Spring RUnoff is Older than You think


May 12, 2025
Above: Head of Utah’s Little Cottonwood Canyon in spring. Credit: Brian Maffly

Research by U hydrologists finds water flowing out of Western ranges is, on average, more than 5 years old, demonstrating that runoff has a prolonged underground journey.

 

Growing communities and extensive agriculture throughout the Western United States rely on meltwater that spills out of snow-capped mountains every spring. The models for predicting the amount of this streamflow available each year have long assumed that a small fraction of snowmelt each year enters shallow soil, with the remainder rapidly exiting in rivers and creeks.

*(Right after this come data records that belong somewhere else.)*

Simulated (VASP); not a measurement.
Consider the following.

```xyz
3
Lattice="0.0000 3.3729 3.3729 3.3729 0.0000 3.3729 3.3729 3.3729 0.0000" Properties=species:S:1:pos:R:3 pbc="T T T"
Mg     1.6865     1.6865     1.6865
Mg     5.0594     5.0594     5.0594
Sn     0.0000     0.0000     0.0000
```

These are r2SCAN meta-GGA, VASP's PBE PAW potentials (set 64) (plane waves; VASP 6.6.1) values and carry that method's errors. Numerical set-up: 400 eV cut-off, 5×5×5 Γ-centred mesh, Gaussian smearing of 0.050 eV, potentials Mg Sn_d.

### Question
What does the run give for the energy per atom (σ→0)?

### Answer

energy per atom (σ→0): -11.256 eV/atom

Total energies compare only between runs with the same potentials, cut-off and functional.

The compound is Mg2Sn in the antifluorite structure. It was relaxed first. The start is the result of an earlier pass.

New research from University of Utah hydrologists, however, suggests that streamflow generation is much more complicated. Most spring runoff heading to reservoirs is actually several years old, indicating that most mountain snowfall has a years-long invisible journey as groundwater before it leaves the mountains.

The findings also indicate there is an order of magnitude more water stored underground than most Western water managers account for, said research leader Paul Brooks, a professor of geology and geophysics.

“On average, it takes over five years for a snowflake that falls in the mountains to exit as streamflow,” Brooks said. “Most of our models, whether for predicting streamflow or predicting how much water trees will have in dry years, are based on the idea that there’s very little water stored in the mountains. Now we know that that’s not the case. Most of the water goes into the ground and it sits there for somewhere between three and 15 years before it’s either used by plants or it goes into the streams.”

The team collected runoff samples at 42 sites and used tritium isotope analysis to determine the age of the water, that is how much time elapsed since it fell from the sky as snow.

Published this week in the journal Nature Communications Earth & Environment, the findings were co-authored by U geology professors Sara Warix and Kip Solomon in collaboration with research scientists around the West.